I don't want to oversell Woody Allen's 31st feature, which I happen to like. The script is full of holes, most of the one-liners are weak and mechanical, and the plot—a nightclub magician gets two of his hypnotized subjects to steal jewels for him—is so deliberately stupid and contrived that one can probably enjoy it only by pretending it's a routine, low-budget second feature on an old-fashioned double bill, which is obviously what Allen intended. Yet it's possible for a picture to be not very good and still be likable—something that doesn't happen very often for me with Allen's pictures. (It happened, momentarily, in Everyone Says I Love You—when Allen exposed his vulnerability by singing the first 16 bars of "I'm Thru With Love.")
The problem with most escapism nowadays is that even if it makes you forget who and where you are, it doesn't really detach you from norms of the world you're living in. By contrast, part of the charm of The Curse of the Jade Scorpion, a color movie set in 1940, is that even though its two lead characters are mainly rude and hostile toward each other when they aren't hypnotized, we don't see any of today's kind of self-absorbed rudeness, as when people talk on mobile phones while they walk or drive down the street, oblivious to everyone else. Indeed, for a little less than two hours, this picture helps us forget that such people exist.
C.W. Briggs (Allen) has been working as an adjuster/investigator at a New York insurance firm for 20 years, and Betty Ann Fitzgerald (Helen Hunt) has been an efficiency expert at the same company for six months. They may snap at each other a lot, but the movie overall is conceived as a duet between them. A duet is even what we hear behind the opening and closing credits—a lovely double improvisation by baritone saxophonist Harry Carney and alto saxophonist Johnny Hodges in Duke Ellington's "Sophisticated Lady"—though working out which character corresponds to which saxophone isn't as simple as it sounds, because both are gruff and aggressive and neither has the lyricism of Carney or Hodges. (Later, when the two characters develop romantic feelings for each other—mainly, it appears, thanks to posthypnotic suggestions—their love theme becomes a swing version of "How High the Moon.")

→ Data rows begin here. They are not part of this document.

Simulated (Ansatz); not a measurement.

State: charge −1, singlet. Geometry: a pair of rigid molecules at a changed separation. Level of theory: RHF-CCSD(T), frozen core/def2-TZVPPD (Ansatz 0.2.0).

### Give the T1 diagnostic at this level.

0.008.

A class difference can be detected in their apartments: his is seedy, shabby, and apparently windowless; hers is much fancier, roomier, and airier—though both feature florid wallpaper and chintzy upholstery that reek of 1940 (courtesy of production designer Santo Loquasto). One reason for the discrepancy may be the secret adulterous affair she's carrying on with her boss, Chris Magruder (Dan Aykroyd). But the clearest class difference may be that she's upwardly mobile, while C.W. is quite content to remain where he is—which is almost anomalous for a Woody Allen hero, and partly accounts for why I like him more than usual here. Judging from the nouveau riche anxieties that typically permeate his other pictures, it might be Betty Ann—or "Fitz," as she's usually called—with whom Allen identifies the most. More precisely, part of the tension between this dueling couple might stem from the fact that they represent the two sides of his personality.
I recently took another look at my favorite Allen picture, his sweet and underrated valentine to showbiz losers, Broadway Danny Rose (1984). This time I think I understood a little better why its title character, played by Allen—a small-time agent for hopeless entertainment acts who gives his all to his clients and never gets ahead—registers with such power and poignancy. Like John Updike's most memorable character, Rabbit Angstrom, Danny Rose is a significant part of his creator but also his ostensible opposite, the phantom that haunts his sleep—a creation based on what he left behind when he moved away from the boondocks and became a professional success, which gives this character a moral force and authenticity that's missing from Allen's other heroes. C.W. is coarser and simpler than Danny Rose and considerably less generous—a street-smart yet embittered gumshoe who's basically given up on romance and is content to flirt idly with an office secretary (Elizabeth Berkley, the star of Showgirls, virtually unrecognizable here) and have occasional one-night stands. He may be closer to a genre type than a character Allen understands personally, yet it's interesting that Allen gives a real performance in the process of putting him together, rather than falling back on his usual persona. Apart from clearly being in his 60s, C.W. isn't completely different from the usual Allen hero—neither is Danny Rose, for that matter—but in both cases affection for Allen's working-class origins is allowed to creep into the performance, replacing the usual fear and disgust.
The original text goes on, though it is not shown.